This last point is quite important; we’ve had well over a decade’s worth of experience in dealing with virtual machines and incorporating them into control environments (CMDB, vulnerability management, configuration management, etc). Most of our tooling just doesn’t fit, conceptually, into a container management system (we’re also seeing issues with elastic compute at the VM level). This leads to an important point:

  • Companies need to prioritize creation of a standard technology stack and support model to enable business lines and dev teams to use this.

Container technology is a form of OS Virtualization

Tools such as VMware ESX virtualize hardware

  • “Here is a virtual Intel server”
    • One physical server, multiple virtual servers
    • Each virtual server can be different, but needs to run on the Intel platform
      • Windows and Linux living together
  • Can run most OS’s unchanged
  • Can present “virtual” hardware (e.g. network, disk interfaces) that are optimized
    • May require special drivers in the guest

Container technologies virtualize the OS

  • “Here is a virtual Linux instance”
    • One Kernel, multiple OS user spaces
    • Each OS user space can be different, but needs to run on the Linux kernel
      • Debian and RedHat living together
  • Can run everything from init/systemd down to a single process

Docker, Docker, Docker. What is Docker?

Docker can be looked at in various different ways…

  • A container run-time engine
    • Uses Linux kernel constructs to segregate workloads
  • An application packaging format
    • Provides a standard way of deploying an application image
  • A build engine
    • Provides a way of creating the application image
  • An ecosystem
    • Repositories, tools, images, workflows, …

Layers upon layers

The Docker engine runs as a privileged process in user space, and so sits on top of a running kernel. This means it can run on a VM or on a bare metal OS deployment. Indeed both forms may exist at the same time. In a VM world the physical host may run both containerized and traditional apps inside different VMs.

It’s important to remember that Docker sits on top of an OS (eg RedHat); it’s not “standalone”

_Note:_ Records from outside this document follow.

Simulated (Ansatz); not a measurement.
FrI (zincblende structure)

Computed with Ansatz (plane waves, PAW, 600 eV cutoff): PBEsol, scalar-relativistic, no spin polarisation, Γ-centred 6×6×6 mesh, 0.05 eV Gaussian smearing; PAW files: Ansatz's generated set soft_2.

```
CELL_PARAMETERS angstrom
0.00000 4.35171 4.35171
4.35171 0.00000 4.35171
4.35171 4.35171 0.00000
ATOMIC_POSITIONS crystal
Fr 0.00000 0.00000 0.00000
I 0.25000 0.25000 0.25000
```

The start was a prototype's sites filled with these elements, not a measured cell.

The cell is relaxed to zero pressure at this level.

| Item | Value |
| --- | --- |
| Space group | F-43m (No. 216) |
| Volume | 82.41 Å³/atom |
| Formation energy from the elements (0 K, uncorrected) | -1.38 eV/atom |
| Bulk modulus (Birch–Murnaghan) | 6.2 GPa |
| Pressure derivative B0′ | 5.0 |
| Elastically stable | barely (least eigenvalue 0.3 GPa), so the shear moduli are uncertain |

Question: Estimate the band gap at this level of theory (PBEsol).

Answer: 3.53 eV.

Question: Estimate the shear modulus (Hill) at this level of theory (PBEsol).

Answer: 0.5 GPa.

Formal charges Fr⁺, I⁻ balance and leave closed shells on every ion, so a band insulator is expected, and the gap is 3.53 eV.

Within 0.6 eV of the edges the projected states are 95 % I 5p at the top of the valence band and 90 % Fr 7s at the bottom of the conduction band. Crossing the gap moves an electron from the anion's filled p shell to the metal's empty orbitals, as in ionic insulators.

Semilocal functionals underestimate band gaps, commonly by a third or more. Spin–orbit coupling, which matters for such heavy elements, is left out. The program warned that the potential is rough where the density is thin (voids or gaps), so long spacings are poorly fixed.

layers (Image from https://blog.docker.com/2016/04/containers-and-vms-together/ )

Docker container images

  • A Docker image can contain anything from a single file to a complete OS
    • Ubuntu, Debian, CentOS, Alpine, …
  • This is an opaque box to our existing tooling and processes
    • Are there any known vulnerabilities in it?
    • What about new vulnerabilities (new CVEs) found after container deployed?
    • Our usual agents can not be installed inside the container
  • A Docker container should be considered immutable
    • Don’t patch a running instance, we destroy it and replace it with a fixed copy
    • How often does the vendor update their containers with patches?
      • This may result in more pushes to production than a traditional app
  • A Docker container should be considered stateless
    • Stateful information (configuration files, log files, data files…) live outside the container

This impacts how we manage our container environment; so many of our tools and processes just don’t work!

Docker runtime

“Rogue” containers

  • docker run debian
    • We’ve now pulled down a copy of a Debian container from the internet and run it
    • Container images could be stored anywhere on the internet
    • How do we ensure only approved containers can be run?

Privilege escalation

  • Giving people access to the docker command grants them root access inside the container
  • This can also be used to effectively give them root access to the whole machine
  • Access to the machine may allow people to see config files containing passwords or secrets (API keys, SSL certs, etc) needed by the container application
  • We may need to consider all interactive access to Docker hosts to be privileged

Image deployment and inventory

  • How do we ingest new vendor containers?
    • What is the process for going from DEV->SIT/UAT->PROD?
    • How do we ensure the image promoted to prod is the same as the one in UAT?
    • What is the deployment model required for this vendor application
      • Standalone? Compose? Swarm mode? Kubernetes? Something else?
      • What networking constructs are created?
      • What ports are opened?
  • Inventory of containers
    • What images have been approved for use?
      • What have been denied (e.g. too many CRITICAL vulnerabilities)
    • Do we know what containers are running, what version, and where?
      • CMDB may be too static, containers may move around a cluster
    • Are the containers running that should be running?
      • How do we monitor application availability?
      • Does the deployment include HA designs?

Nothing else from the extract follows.